Ben Stokes, what a man!
Ben Stokes century leads England to epic Ashes-saving win at Headingley.
Ben Stokes' astonishing 135 not out repeated his World Cup heroics and gave England one of their greatest victories to keep the Ashes series against Australia alive.
Just as he dragged England through the super over against New Zealand, Stokes played one of the most incredible Test innings by an Englishman to level the series at 1-1.
In the chase of an England record 359 at a delirious Headingley, the home side still needed 73 when Stokes was joined by last man Jack Leach.
Like he did in his innings six weeks ago to the day at Lord's, Stokes launched a stunning solo assault.
He planted off-spinner Nathan Lyon for three sixes and followed that up by hitting Josh Hazlewood for four, six and six in three consecutive balls, during which point he passed 100.
With 17 needed to win, Stokes was dropped by a diving Marcus Harris. From the next over, Leach should have been run out, only for Lyon to fumble the ball and, from the very next delivery, Stokes could have been lbw, but Australia were out of reviews.
In the next over, Leach scrambled a single off Pat Cummins and, with one to win, Stokes hammered through the covers and sank to his knees in exhausted celebration.
It means the series is level with two matches to play, with the fourth Test at Old Trafford beginning on 4 September.
If the World Cup final was one of the most incredible games of cricket ever played, for the scale of its drama, tension and heart-stopping finish to be matched in the same summer is barely believable.
At the centre of both was Stokes, who added to his growing legend by single-handedly maintaining England's hopes of regaining the urn.
Not only that, but he added yet another classic memory to a ground steeped in Ashes history by matching the exploits of Ian Botham in 1981.
An expectant Headingley was full before play began and, even though at one stage England lost five wickets for 41 runs, as long as there was Stokes, there was hope.
The noise gradually cranked up with every run added in his last-wicket partnership, the Western Terrace growing in celebration with each ball that Stokes dispatched into the crowd.
As the winning runs were scored, the noise released matched the magnitude of the achievement.
When Stokes summoned the energy to drag himself from the field, he paused and soaked up the adulation, once again as England's magnificent match-winner.
From 156-3 overnight, England lost Joe Root with only two added to his overnight 75, only for Jonny Bairstow to arrive and take the fight to Australia.

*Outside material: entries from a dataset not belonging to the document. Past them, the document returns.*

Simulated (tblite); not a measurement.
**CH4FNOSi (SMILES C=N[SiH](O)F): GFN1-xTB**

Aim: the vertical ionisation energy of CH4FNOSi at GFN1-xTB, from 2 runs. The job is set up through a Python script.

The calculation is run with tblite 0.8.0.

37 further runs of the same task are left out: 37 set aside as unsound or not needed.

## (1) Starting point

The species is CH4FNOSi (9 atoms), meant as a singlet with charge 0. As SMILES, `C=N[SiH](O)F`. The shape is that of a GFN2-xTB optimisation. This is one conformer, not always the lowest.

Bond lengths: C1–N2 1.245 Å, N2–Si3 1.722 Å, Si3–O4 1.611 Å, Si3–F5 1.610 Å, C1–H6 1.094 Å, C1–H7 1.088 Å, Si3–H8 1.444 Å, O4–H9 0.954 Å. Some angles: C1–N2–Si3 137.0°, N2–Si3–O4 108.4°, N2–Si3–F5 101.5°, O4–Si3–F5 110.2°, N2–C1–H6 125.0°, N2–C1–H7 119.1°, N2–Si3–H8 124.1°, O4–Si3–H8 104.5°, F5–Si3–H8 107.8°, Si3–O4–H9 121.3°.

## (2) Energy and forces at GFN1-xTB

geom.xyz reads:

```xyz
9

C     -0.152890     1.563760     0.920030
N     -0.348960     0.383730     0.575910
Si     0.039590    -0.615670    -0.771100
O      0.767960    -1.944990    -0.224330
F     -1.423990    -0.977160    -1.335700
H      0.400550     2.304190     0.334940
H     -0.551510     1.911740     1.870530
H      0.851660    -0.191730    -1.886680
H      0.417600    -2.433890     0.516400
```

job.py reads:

As of Saturday evening, Stokes was almost shotless - he scored only three off his first 73 balls and was dropped by David Warner at slip off Lyon on 34 - but was swept along with Bairstow in a fifth-wicket stand of 86.
However, Bairstow was caught at second slip just after lunch, Jos Buttler was run out in a mix-up with Stokes, Jofra Archer heaved into the hands of deep mid-wicket and Stuart Broad was trapped lbw. The game looked gone.
That was to discount Stokes, who switched from careful defence to clean striking, his strokeplay made all the more brilliant by the knowledge that one mistake would have ended the match.
At the other end Leach stoutly survived the one or two deliveries he was trusted to defend at the end of each over - his contribution to the partnership of 76 was one not out from 17 balls.
Stokes, though, was in one-day mode - his last 84 runs came from 67 balls. He lofted Lyon down the ground and then into the crowd with an outrageous reverse-sweep.
He heaved the pace bowlers into the leg side, but also picked gaps in the deep-set field and ran hard.
There was the drama of Harris' dropped catch at third man - almost identical to Simon Jones at Edgbaston in 2005 - Lyon's fumble when Leach was well short of his ground and the leg-before decision that should have accounted for Stokes when there was only two to win.
But Stokes was not to be denied and one of the most memorable moments in English cricket history was served up in the baking sunshine.
When they were dismantled for 67 on Friday, England looked to have wasted a golden opportunity to level the series.
Instead, they became only the third team in Test history to be bowled out for less than 70 in their first innings and go on to win, as well as setting up a grandstand battle in the final two matches.
Australia's premier batsman Steve Smith and England's all-time leading wicket-taker James Anderson are set to return for the fourth Test, the latter on his home ground.
If that match, or the finale at The Oval, can follow the fluctuations of the first three Tests - remember, Smith's brilliance won Australia the first and England were denied in the Lord's dark in the second - then the 2019 Ashes will be spoken of in the same breath as the 2005 series.
England cannot afford to lose either of the final two Tests, otherwise Australia will retain the urn.
England certainly have issues to address, but when Stokes plays like he did at Headingley, anything seems possible.
Do not let success go to your head and do not let failure get to your heart.